Most lions spend their days in one of three places: in the shade of a bush, draped across a termite mound, or stretched out on a kopje. The lions of Ishasha have other ideas.
The Ishasha sector of Queen Elizabeth National Park, tucked into the southernmost corner of the park near the Uganda-DR Congo border, is home to one of the only populations of tree-climbing lions in the world, the other being in Tanzania’s Lake Manyara National Park. Nobody is entirely sure why the Ishasha lions developed this behaviour: theories range from escaping biting insects on the ground, to gaining better vantage points to spot prey, to simply the fact that it’s rather comfortable up there. The lions don’t seem particularly interested in explaining themselves.
The morning we found them, they were arranged in a magnificent, ridiculous sculpture across three adjacent fig trees: one large female spread-eagled on the thickest branch with the total relaxation of a cat that owns the world; two sub-adults draped less gracefully on lower limbs; and one adolescent male who looked faintly uncertain about the whole enterprise and was clearly questioning whether descending might involve more dignity than the position he’d gotten himself into.
We sat beneath them for forty minutes. Our guide Oliver spoke softly, explaining the pride dynamics: which female was dominant, where the big male had last been seen, how this pride’s territory overlapped with elephant corridors. The lions looked down at us occasionally with supreme, yawning indifference.

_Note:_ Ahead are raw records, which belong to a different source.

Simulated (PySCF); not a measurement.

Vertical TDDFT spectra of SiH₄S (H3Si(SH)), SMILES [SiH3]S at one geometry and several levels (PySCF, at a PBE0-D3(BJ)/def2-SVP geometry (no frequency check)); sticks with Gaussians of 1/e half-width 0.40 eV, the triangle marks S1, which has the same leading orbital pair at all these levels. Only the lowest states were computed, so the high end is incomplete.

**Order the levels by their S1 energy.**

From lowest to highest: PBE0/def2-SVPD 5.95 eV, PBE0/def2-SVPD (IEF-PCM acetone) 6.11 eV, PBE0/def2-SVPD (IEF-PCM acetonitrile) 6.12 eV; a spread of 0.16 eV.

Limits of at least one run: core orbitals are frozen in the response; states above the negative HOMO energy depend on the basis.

Below the trees, the Ishasha floodplain stretched away in every direction: an extraordinary landscape of river, papyrus swamp, and open savannah dotted with African wild sage and gardenia trees. A herd of Uganda kob cantered across the middle distance. A martial eagle circled silently above. The morning light was extraordinary.
The best game drives don’t deliver predictable wildlife — they deliver moments. And a morning beneath the tree-climbing lions of Ishasha is a moment that visits you for years afterwards, arriving unexpectedly when you’re somewhere utterly ordinary and briefly transporting you back to that absurdly improbable scene under the fig trees.